Understanding the economic impact of forestry and tree farms in the region, Southeastern leaders are pushing back. Gov. Nathan Deal’s 2012 executive order forbids state government construction projects from seeking LEED certification. Alabama and Mississippi enacted bans; a ban is under consideration in North Carolina; South Carolina prohibits state projects from earning points from FSC wood and Florida legislaton encourages the use of local wood. 

While the certification is voluntary, the dominant role of LEED as a rating system for "sustainable" practices in construction could push Georgia’s forestry industry into a corner, shrinking the marketplace for Georgia’s product or forcing foresters to adopt the costlier FSC standard. In fact, a new study comparing the standards maintains that continuing competition among the certification standards will temper the economic impact on the industry and on the costs. 
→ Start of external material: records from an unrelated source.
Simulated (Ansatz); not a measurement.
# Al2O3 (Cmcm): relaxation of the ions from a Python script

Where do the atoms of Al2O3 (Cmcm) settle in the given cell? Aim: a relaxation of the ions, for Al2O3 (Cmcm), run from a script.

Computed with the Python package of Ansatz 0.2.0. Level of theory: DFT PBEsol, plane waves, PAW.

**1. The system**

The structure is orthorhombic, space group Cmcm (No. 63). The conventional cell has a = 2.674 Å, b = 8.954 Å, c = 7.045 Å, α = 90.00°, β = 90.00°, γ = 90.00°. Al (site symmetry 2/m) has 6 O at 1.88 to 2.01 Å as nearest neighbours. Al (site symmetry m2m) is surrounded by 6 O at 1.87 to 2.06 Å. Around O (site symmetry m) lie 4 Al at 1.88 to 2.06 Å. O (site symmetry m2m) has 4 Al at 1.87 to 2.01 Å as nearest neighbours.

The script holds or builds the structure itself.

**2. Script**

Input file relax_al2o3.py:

The study by EconoSTATS, a George Mason University project, found that "the FSC standards impose significantly higher costs and lead to significantly lower output (in the South the most significant negative economic impacts were associated with designating certain forests as ‘plantations’).  Higher costs and lower output lead to lower economic activity including lost jobs, incomes, and tax revenues."  

"The FSC standards also reduce operational flexibility creating additional economic costs that, while difficult to measure, are no less real," the authors say. 

Even worse: According to the study, FSC’s standards are applied differently around the world, so that the U.S. certification may be more difficult to achieve than, say, FSC-certified wood imported here from Brazil or Russia. A global standard that is applied unevenly is patently unfair to U.S. foresters, who already must operate under stringent state and federal environmental standards.

The ramifications of the FSC certification becoming the dominant standard should be a cause for concern. It may be just a thorn in the side of the South for now, but it could be a two-by-four to the region’s economy unless policy-makers maintain their vigilance.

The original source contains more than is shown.